Column names can include dtype specification as ‘name:dtype’.
- Parameters:
columns – list of column names (optionally with ‘:dtype’ suffix)
main – default dtype for columns without explicit dtype
shapes – list of shapes for each column
- Returns:
numpy dtype
- cosmic_toolbox.arraytools.get_dtype_of_list(lst)[source]
Get the dtype of all elements in a list (must be uniform).
- Parameters:
lst – list of arrays
- Returns:
numpy dtype
- Raises:
AssertionError – if not all elements have the same dtype
- cosmic_toolbox.arraytools.get_finite_mask(rec)[source]
Get a mask for finite rows (i.e., rows without NaNs or infs) in a numpy structured array.
- Parameters:
rec – numpy structured array
- Returns:
numpy structured array
- cosmic_toolbox.arraytools.get_hdf_col_names(path)[source]

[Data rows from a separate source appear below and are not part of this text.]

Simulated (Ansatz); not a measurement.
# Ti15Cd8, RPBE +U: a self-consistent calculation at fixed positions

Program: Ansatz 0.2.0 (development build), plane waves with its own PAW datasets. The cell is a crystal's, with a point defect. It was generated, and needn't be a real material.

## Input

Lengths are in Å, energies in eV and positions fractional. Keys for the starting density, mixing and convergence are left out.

Get column names from an HDF5 file or directory of HDF5 files.
- Parameters:
path – path to HDF5 file or directory
- Returns:
list of column names
- cosmic_toolbox.arraytools.get_inf_mask(rec)[source]
Get a mask for rows with infs in a numpy structured array.
- Parameters:
rec – numpy structured array
- Returns:
numpy structured array
- cosmic_toolbox.arraytools.get_loading_dtypes(dtype_list)[source]
Convert dtype list for loading from HDF5 (bytes to unicode).
- Parameters:
dtype_list – list of (name, dtype, …) tuples
- Returns:
list of Python-compatible dtype tuples
- cosmic_toolbox.arraytools.get_nan_mask(rec)[source]
Get a mask for rows with NaNs in a numpy structured array.
- Parameters:
rec – numpy structured array
- Returns:
numpy structured array
- cosmic_toolbox.arraytools.get_storing_dtypes(dtype_list)[source]
Convert dtype list for HDF5 storage (unicode to bytes).
- Parameters:
dtype_list – list of (name, dtype, …) tuples
- Returns:
list of storage-compatible dtype tuples
- cosmic_toolbox.arraytools.load_hdf(filename, first_row=-1, last_row=-1)[source]
Load a structured array from an HDF5 file’s ‘data’ dataset.
- Parameters:
filename – path to the HDF5 file
first_row – first row to load (-1 for beginning)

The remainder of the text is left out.